Next, determine a method find a location central to the most parks. Given our challenge scenario we could start in the best location, explore the parks near there on the weekends, then move on to the second best location and repeat until we’ve visited every park!

K-Means clustering is a good candidate for identifying multiple central points. It allows us to pick “K” groups and the algorithm will pick the mean or central point for each of the groups.

For example, pick 3 groups and the results would be calculated and be visualized as follows:

kvalue <- 3
kstart <- trunc(sqrt(nrow(lower48parks)) / kvalue)

lower48kmeans <- kmeans(dplyr::select(lower48parks, Lat, Long), 
                        kvalue, 
                        nstart = kstart)

ggplot() + usa +
  geom_point(data = lower48parks, 
             aes(x = Long, y = Lat, color = factor(lower48kmeans$cluster)),
             size = 4) +
  geom_point(data = data.frame(lower48kmeans$centers),
             aes(x = Long, y = Lat), color = "red", shape = 4, size = 10) +
  theme_void() +
  labs(title = "US National Parks", 
       subtitle = paste("Lower 48 - Park Locations w/KMeans Clustering, k = ",kvalue,sep=""),
       color = "Cluster")

From the map, given a “K” of 3 the algorithm divided the parks and determined central points in Nevada, Colorado and Kentucky.

What if we assign a “K” of 1 to 10? That would give us 55 locations that are central to their respective groupings.

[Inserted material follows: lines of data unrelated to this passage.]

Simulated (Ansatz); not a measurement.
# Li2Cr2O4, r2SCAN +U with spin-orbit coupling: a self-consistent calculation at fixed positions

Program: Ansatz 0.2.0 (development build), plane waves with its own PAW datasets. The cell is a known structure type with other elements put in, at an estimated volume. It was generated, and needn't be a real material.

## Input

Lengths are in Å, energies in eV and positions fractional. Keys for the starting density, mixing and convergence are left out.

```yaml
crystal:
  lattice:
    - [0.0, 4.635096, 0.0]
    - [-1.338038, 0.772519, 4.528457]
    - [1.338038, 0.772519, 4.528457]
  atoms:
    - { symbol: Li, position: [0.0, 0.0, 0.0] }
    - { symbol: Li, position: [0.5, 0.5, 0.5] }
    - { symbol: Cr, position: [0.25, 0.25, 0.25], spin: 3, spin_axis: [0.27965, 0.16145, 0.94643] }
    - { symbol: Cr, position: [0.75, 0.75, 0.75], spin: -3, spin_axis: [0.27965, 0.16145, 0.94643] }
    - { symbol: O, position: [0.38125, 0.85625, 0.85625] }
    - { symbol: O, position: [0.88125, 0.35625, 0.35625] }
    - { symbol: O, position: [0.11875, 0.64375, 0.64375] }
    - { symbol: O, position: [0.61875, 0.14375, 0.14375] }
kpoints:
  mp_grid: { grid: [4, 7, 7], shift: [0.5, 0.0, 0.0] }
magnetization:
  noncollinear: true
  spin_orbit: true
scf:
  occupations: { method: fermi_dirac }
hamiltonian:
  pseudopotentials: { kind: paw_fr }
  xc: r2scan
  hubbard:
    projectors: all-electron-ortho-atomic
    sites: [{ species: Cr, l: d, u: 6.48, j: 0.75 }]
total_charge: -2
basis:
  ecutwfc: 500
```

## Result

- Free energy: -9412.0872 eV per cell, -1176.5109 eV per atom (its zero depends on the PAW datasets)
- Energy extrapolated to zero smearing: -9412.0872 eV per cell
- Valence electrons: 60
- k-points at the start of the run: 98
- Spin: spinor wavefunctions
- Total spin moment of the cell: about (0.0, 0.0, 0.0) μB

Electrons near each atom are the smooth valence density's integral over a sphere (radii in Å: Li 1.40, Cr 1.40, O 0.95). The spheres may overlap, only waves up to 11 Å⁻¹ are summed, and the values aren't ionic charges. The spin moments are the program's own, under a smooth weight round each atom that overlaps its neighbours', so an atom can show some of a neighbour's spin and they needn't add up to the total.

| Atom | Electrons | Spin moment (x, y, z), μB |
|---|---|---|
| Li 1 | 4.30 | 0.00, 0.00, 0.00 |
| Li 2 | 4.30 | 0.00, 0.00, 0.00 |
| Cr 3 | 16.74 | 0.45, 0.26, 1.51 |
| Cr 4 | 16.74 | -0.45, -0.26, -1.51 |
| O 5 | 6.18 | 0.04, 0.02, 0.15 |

# Create an empty data frame loaded with the parks locations
lower48grid <- lower48parks %>%
  dplyr::select(Name, Initial, Lat, Long) %>%
  mutate(k = 0,
         kdistance = 0)
lower48kmeans <- data.frame(n = as.numeric(),
                            k = as.numeric(),
                            Lat = as.numeric(),
                            Long = as.numeric())

# Loop through 10 values of K and save the results to the data frame
for (i in 1:10) {
  kvalue <- i
  kstart <- trunc(sqrt(nrow(lower48parks)) / kvalue)
  kstart <- ifelse(kstart == 0,1,kstart)
  imeans <- data.frame(kmeans(dplyr::select(lower48parks, Lat, Long), 
                        kvalue, 
                        nstart = kstart)$centers) %>%
            mutate(k = row_number())
  lower48kmeans <- rbind(lower48kmeans,
                         data.frame(
                           n = i,
                           k = imeans$k,
                           Lat = imeans$Lat,
                           Long = imeans$Long))
}

# Plot all 10 groupings
ggplot() + usa +
  geom_point(data = lower48parks, 
             aes(x = Long, y = Lat)) +
  geom_point(data = lower48kmeans,
             aes(x = Long, y = Lat), shape = 4, size = 7, color = "red") +
  facet_wrap(~n, ncol = 3) +
  theme(strip.text = element_text(size=20)) +
  theme_void() +
  labs(title = "US National Parks", 
       subtitle = "Lower 48 - Park Locations w/KMeans Clustering, k = 1 to 10",
       color = "Cluster")

These 55 points will be evaluated to see which has the most of the 50 parks within a weekend trip distance.

The assumption is that a weekend trip distance is no further than 200 miles or about a four hour drive one way. One of the map libraries could calculate the exact driving distance but we will save that for another project. For this analysis we will calculate the geometrical distance.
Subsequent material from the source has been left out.